At year-end, the market value of the share capital excluding the treasury shares was EUR 173.0 million. For the latest trading information, please visit: www.aspo. com.

Share ownership

Aspo's shares are included in the bookentry system maintained by Euroclear Finland Ltd.

At the end of 2014, the number of shareholders at Aspo totaled 8,150. Of these, 98.3% represented direct shareholding and 1.7% nominee registrations. A total of 0.2% of the shares was held by foreign entities.

On December 31, 2014, the ten largest shareholders owned a total of 38.88% of the company's shares and voting rights.

A list of major shareholders with monthly updates is shown on the corporate website at: www.aspo.com.

Shareholding by the Group Executive Committee and the Board of Directors

On December 31, 2014, the total number of shares owned by the members of Aspo Plc's Board of Directors with entities under their control was 4,512,853 shares, which represents 14.57% of the shares and voting rights.

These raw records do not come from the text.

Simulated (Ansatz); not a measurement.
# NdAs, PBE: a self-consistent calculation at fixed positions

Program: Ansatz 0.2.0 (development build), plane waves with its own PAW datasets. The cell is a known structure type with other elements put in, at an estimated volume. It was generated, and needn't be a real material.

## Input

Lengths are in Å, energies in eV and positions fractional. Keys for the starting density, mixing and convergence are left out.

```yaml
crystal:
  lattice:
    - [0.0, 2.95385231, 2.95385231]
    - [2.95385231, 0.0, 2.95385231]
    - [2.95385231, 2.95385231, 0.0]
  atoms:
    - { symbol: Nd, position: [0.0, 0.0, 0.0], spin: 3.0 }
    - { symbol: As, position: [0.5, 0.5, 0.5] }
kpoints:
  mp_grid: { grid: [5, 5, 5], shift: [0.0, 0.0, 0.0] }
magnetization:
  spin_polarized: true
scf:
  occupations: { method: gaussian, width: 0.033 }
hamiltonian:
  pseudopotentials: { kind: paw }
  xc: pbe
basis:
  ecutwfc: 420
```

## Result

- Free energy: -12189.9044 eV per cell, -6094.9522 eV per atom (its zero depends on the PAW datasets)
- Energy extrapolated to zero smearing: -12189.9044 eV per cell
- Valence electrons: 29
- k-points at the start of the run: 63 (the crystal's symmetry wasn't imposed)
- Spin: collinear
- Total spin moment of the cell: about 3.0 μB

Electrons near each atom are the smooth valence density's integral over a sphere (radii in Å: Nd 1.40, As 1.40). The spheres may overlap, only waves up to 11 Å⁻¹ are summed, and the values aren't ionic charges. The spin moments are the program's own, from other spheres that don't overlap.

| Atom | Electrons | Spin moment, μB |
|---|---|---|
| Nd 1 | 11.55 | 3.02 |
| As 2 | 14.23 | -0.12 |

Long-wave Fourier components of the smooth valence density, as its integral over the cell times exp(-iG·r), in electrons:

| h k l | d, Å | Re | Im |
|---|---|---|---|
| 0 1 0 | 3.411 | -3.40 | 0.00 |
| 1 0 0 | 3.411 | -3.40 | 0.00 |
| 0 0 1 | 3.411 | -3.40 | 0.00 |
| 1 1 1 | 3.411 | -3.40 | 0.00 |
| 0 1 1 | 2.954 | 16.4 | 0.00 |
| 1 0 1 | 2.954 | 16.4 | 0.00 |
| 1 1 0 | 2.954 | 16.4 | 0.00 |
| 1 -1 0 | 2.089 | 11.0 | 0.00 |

On December 31, 2014, Aspo Plc's CEO and the other members of the Group Executive Committee held a total of 189,620 shares, which represents 0.6% of the shares and voting rights.

Share price performance EUR

Share trading and average prices

Equity/share EUR

Number of shareholders

Dividend Proposal of the Board

The parent company's distributable funds totaled EUR 36,690,325.55 with the profit for the financial year totaling EUR 5,334,319.94.

The company's registered number of shares on December 31, 2014 was 30,975,524, of which the company held directly or indirectly 573,385.

The Board of Directors proposes that the company's distributable funds be distributed as follows:

– A dividend of EUR 0.40 per share be paid out on 30,402,139 shares EUR 12,160,855.60
– to be retained in shareholders' equity EUR 24,529,469.95
EUR 36,690,325.55

No dividend is paid to the treasury shares held by Aspo Plc or its subsidiaries.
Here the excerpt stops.